Data Preparation for Solar PV Energy Prediction with LSTM

This post summarizes the project and the key code/plots from the notebook Data_Preparation_for_Solar_PV_Energy_Prediction_with_LSTM_V.ipynb.

TL;DR

Performed DBSCAN-based outlier cleaning and targeted feature engineering (cyclical time features and sunrise-offsets) to improve forecasting signal quality.
Built and trained a custom LSTM variant in PyTorch for multivariate time-series forecasting and evaluated performance on held-out data.

PV_Array_4.csv — primary PV array time-series (power, irradiance, weather features, timestamp parts)
sunrise_sunset_data_2024.csv — daily sunrise and sunset timestamps used to restrict analysis to daylight hours

Data provenance: The datasets contain real measurements collected from solar panels installed at my school (not synthetic or simulated).

Both datasets are originally downloaded inside the notebook (via gdown), then loaded with pandas.read_csv.

Compose a single datetime column and align the two data sources via an as-of merge.
Reindex to a uniform time grid (5-minute frequency) and filter to daytime points using sunrise/sunset.
Detect and treat outliers in the (irradiance, power) space using DBSCAN, then project outliers onto a smoothed, monotonic mean curve built with isotonic regression + interpolation.
Engineer cyclical time features (sine/cosine for hour and month) and an elapsed-time-since-sunrise feature.
Normalize numeric features before sequence building.

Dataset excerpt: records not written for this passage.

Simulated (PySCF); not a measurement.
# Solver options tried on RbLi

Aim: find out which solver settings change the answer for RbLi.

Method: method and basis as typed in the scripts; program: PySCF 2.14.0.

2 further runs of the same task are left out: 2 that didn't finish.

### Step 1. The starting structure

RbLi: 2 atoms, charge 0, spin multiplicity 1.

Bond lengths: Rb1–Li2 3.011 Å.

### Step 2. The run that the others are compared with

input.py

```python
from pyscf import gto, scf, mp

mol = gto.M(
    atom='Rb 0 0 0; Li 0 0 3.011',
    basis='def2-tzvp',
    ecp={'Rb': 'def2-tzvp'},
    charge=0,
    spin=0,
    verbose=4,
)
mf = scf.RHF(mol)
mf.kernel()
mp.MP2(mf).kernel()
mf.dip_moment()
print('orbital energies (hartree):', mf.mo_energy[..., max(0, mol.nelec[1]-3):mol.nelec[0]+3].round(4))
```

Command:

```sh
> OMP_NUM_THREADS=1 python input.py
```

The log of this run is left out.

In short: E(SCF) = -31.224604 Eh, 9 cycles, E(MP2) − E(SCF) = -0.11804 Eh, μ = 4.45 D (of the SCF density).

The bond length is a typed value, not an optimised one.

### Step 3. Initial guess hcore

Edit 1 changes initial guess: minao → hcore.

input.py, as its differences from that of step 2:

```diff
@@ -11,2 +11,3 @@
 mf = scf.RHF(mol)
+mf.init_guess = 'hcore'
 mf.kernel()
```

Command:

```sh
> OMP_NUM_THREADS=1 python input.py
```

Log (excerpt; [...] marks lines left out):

DBSCAN is used to separate normal operating points from rare/noisy points.
Identified outliers are projected onto a physics-informed monotonic mapping (irradiance → expected power) via isotonic regression and interpolation, preserving the physical monotonic relationship between irradiance and power.

Custom 2-layer LSTM variant implemented in PyTorch.
Trained for forecasting Active Power from multivariate inputs (irradiance, temperature, humidity, rainfall, time features).
Standard training loop with MSE loss and early stopping on validation loss.